UV print on metal, ceramics, shelf, plants | Installation size | 2012-2018
A type of plant pot made with modified polydrum can frequently be found in my local neighborhood in Taiwan. The offending industrial blue and the dull texture of plastic are a bit abrupt among the usual fine ceramic and plastic mimicking brick-red. These diverse forms of plastic containers were originally used in factories to contain raw materials, wastes, lube oil, or half-finished products.
In Taiwan, the boundary between industrial and agricultural, and the dividing of communities and factories, are commonly blurred; in other words, they all grow together. In addition to the past policy of “House as a factory”, those factory containers were not unfamiliar to the neighbors. By the folk wisdom of discovering the other uses for things, some ousted containers were taken and turned into plant pots. This is a virtue of no waste, as well as the aesthetic of alternatives. The decommissioned plasticware becomes a negligible favour offer to the neighbors, and the plebeians gain a small compensation from the irregular industrial next door. The plants in the polydrum pot are really rooted in compromise. Although the community surroundings are not sophisticated or exactly appropriated, the opulence of the natural conditions of Taiwan allows them to thrive.

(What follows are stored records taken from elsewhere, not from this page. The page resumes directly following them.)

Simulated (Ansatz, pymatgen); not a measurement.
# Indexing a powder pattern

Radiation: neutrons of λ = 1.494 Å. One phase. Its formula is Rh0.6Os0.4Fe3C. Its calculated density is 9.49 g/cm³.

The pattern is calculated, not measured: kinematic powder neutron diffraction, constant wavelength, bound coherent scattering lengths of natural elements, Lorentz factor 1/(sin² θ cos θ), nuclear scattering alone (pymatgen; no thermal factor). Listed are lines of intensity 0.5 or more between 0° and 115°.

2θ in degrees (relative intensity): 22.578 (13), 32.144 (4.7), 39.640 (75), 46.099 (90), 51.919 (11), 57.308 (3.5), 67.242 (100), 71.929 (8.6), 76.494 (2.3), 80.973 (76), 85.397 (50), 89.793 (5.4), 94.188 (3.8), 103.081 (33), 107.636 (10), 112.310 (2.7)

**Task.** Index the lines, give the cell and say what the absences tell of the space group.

I took pictures of these plant pots and examined them as a typology. For the installation, the pictures will print on aluminium plates; having the material gleam under the image reminds us of its industrial origin. The size of the pictures changed relative to the size of plants, while the ratio of the pots is the same. Finally, the style of these polydrum pots will become refined and render them the same as authentic ceramic, and they will become a dedicated home to the plants.